Days 39 to 41 – Chicago
I travel through picture perfect Wisconsin countryside – rolling hills dotted with small farms and ranches. Horses and cows grazing by the road stop to watch me pass. Its early morning and the mist rising from the fields adds layers of haze and depth, separating the hills, coloring them pale yellow from the rising sun. [...]
I travel through picture perfect Wisconsin countryside – rolling hills dotted with small farms and ranches. Horses and cows grazing by the road stop to watch me pass. Its early morning and the mist rising from the fields adds layers of haze and depth, separating the hills, coloring them pale yellow from the rising sun.
I stop for coffee in Beloit, a small industrial city on the Wisconsin/Illinois border. There is a street fair and I search in vain for some healthy, delicious baked goods (curse you Pondsford!).

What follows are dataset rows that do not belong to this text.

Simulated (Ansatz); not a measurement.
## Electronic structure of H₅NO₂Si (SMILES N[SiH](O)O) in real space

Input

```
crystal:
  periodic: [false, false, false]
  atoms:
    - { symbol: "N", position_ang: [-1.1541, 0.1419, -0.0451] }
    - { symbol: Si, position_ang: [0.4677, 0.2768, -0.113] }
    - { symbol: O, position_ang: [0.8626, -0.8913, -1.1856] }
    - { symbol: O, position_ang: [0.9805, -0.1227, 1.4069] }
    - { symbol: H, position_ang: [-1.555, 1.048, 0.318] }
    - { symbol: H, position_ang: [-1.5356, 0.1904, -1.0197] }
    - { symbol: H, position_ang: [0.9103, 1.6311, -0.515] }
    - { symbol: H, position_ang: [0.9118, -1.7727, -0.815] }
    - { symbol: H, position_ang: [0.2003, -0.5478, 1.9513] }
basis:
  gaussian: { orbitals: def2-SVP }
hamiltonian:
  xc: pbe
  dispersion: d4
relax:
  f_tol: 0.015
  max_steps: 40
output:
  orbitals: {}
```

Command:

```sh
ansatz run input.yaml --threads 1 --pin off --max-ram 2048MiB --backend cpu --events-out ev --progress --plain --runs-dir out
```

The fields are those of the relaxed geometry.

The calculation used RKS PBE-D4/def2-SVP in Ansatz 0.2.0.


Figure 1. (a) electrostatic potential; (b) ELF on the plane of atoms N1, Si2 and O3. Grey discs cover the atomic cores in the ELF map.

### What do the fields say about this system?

As I near Chicago the enormity of the megalopolis impresses me. A full hour away and I feel like I’ve already arrived. The north west suburbs extend almost to the state line. The traffic becomes dense and I encounter several toll gates. It’s costs about $10 just to get close to the city. Like Milwaukee, they are in the middle of a drought/heat wave of legendary proportions. As I crawl through broken city streets the temperature gauge on the bike registers over 100. I am getting closer to the proverbial straw that broke the camel’s back and feel that my days around big cities are numbered. I take side streets and find the neighborhoods quite nice. Modest, tidy brick homes with lots of big,mature trees line quiet streets. I arrive and breathe a sign of relief.
I am visiting my friend Julie. We were good friends in the early nineties. We both worked at the Cantina in Mill Valley. This is the first time we’ve seen each other for almost 15 years, but it’s like it was yesterday. Good friends are like that. We are invited to a BBQ and are blown away with the pile of ribs that await us. The chef has spent all day cooking two dozen full racks of beef ribs on a grill the size of a kiddie pool. They are amazing. I soak up the Oak Park neighborhood, enjoying the company. Julie’s mom Laura is there. She’s always felt more like a peer than a friend’s parent, super nice and very young at heart.
Julie’s cousin Rachel is visiting too and we finish the night joined by two of her friends and some good tequila.
The next day I get a tour of some stunning Oak Park homes, including the home and studio that Frank Lloyd Wright designed in the late 19th century. I end the day with a great home cooked meal ( so welcome on my trip filled with motels and restaurants) and some fun with art supplies in Julie’s studio.
Monday I get a tour of downtown and the Art Institute. Julie is a native Chicagoan and a member of the Art Institute and makes a fabulous tour guide. Despite record temperatures we have a good time seeing one of the worlds great cities and a lot of fine art.